Re: A Famous Security Bug

Anton Shepelev <anton.txt@gmail.moc> writes:

Kaz Kylheku to Stefan Ram:
>

  A "famous security bug":
>
void f( void )
{ char buffer[ MAX ];
  /* . . . */
  memset( buffer, 0, sizeof( buffer )); }
>
  . Can you see what the bug is?

>
I don't know about "the bug", but conditions can be
identified under which that would have a problem
executing, like MAX being in excess of available automatic
storage.
>
If the /*...*/ comment represents the elision of some
security sensitive code, where the memset is intended to
obliterate secret information, of course, that
obliteration is not required to work.
>
After the memset, the buffer has no next use, so the all
the assignments performed by memset to the bytes of buffer
are dead assignments that can be elided.
>
To securely clear memory, you have to use a function for
that purpose that is not susceptible to optimization.

>
I think this behavior (of a C compiler) rather stupid.  In a
low-level imperative language, the compiled program shall
do whatever the programmer commands it to do.  If he
commands it to clear the buffer, it shall clear the buffer.
This optimisation is too high-level, too counter-inituitive,
even deceitful.  The optimiser is free to perform the task
in the fastest manner possible, but it shall not ignore the
programmer's order to zero-fill the buffer, especially
without emitting a warning about (potentially!) redundant
code, which it is the programmer's reponsibility to confirm
and remove.
>
Redundant code shall be dealt with in the source, rather than
in the executable.

Then C is not what you call a "low-level imperative language", and none
of your "shall"s apply to the language defined by the ISO C standard.

C programs define behavior, not generated machine code.  If an
implementation can implement the behavior of a C program with a memset()
call without invoking memset(), it's free to do so.

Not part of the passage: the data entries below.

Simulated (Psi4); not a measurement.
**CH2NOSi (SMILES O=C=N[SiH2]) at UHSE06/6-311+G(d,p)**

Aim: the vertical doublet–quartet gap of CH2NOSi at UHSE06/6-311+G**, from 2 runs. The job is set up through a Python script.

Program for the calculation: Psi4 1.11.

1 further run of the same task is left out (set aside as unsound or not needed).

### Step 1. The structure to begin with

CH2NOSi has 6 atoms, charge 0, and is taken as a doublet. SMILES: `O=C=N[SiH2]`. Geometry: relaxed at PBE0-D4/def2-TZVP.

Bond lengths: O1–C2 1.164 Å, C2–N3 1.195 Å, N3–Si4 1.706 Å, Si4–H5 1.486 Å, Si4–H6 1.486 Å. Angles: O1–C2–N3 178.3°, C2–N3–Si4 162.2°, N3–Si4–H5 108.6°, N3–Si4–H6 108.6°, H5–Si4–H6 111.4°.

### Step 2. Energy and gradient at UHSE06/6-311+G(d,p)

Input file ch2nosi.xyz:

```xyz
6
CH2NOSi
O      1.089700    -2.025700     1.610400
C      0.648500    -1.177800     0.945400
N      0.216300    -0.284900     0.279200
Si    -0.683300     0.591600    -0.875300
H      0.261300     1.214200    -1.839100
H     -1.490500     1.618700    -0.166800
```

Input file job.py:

The programmer's intent in the code snippet that started this thread was
for the memset call to erase sensitive data in memory that, after the
function returns, is not part of any object.  C (prior to C23) doesn't
provide a way to do that.  Any program whose observable behavior differs
depending on whether that memory was cleared has undefined behavior.

Judicious use of "volatile" should avoid the problem.

5.1.2.3p6:

    The least requirements on a conforming implementation are:

    - Volatile accesses to objects are evaluated strictly according
      to the rules of the abstract machine.

    - At program termination, all data written into files shall be
      identical to the result that execution of the program according
      to the abstract semantics would have produced.

    - The input and output dynamics of interactive devices shall take
      place as specified in 7.23.3.  The intent of these requirements
      is that unbuffered or line-buffered output appear as soon as
      possible, to ensure that prompting messages appear prior to a
      program waiting for input.

    This is the *observable behavior* of the program.

If you think that's stupid, I won't try to change your mind, but the
meaning is clear.

--
Keith Thompson (The_Other_Keith) Keith.S.Thompson+u@gmail.com
Working, but not speaking, for Medtronic
void Void(void) { Void(); } /* The recursive call of the void */